Fused deposition modeling (FDM) is an additive manufacturing technology commonly used for modeling, prototyping, and production applications. The technology was developed by S. Scott Crump in the late 1980s and was commercialized in 1990. The FDM technology is marketed commercially by Stratasys, which also holds a trademark on the term.
Like most other additive manufacturing processes (such as 3D printing and stereolithography) FDM works on an "additive" principle by laying down material in layers. A plastic filament or metal wire is unwound from a coil and supplies material to an extrusion nozzle which can turn on and off the flow. The nozzle is heated to melt the material and can be moved in both horizontal and vertical directions by a numerically controlled mechanism, directly controlled by a computer-aided manufacturing (CAM) software package. The model or part is produced by extruding small beads of thermoplastic material to form layers as the material hardens immediately after extrusion from the nozzle.

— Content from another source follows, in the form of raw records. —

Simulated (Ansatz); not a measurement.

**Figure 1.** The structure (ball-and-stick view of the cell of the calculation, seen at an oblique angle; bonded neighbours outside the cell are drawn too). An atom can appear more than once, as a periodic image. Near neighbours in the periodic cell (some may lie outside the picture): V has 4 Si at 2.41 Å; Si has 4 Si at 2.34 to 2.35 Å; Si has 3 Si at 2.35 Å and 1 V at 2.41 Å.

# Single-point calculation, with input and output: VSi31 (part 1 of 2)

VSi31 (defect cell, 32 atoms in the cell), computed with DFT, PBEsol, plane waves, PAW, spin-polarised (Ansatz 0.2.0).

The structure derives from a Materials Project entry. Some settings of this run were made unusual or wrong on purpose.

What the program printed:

Several materials are available with different trade-offs between strength and temperature properties. As well as acrylonitrile butadiene styrene (ABS) polymer, the FDM technology can also be used with polycarbonates, polycaprolactone, polyphenylsulfones and waxes. A "water-soluble" material can be used for making temporary supports while manufacturing is in progress. Marketed under the name WaterWorks by Stratasys, this soluble support material is quickly dissolved with specialized mechanical agitation equipment utilizing a precisely heated sodium hydroxide solution.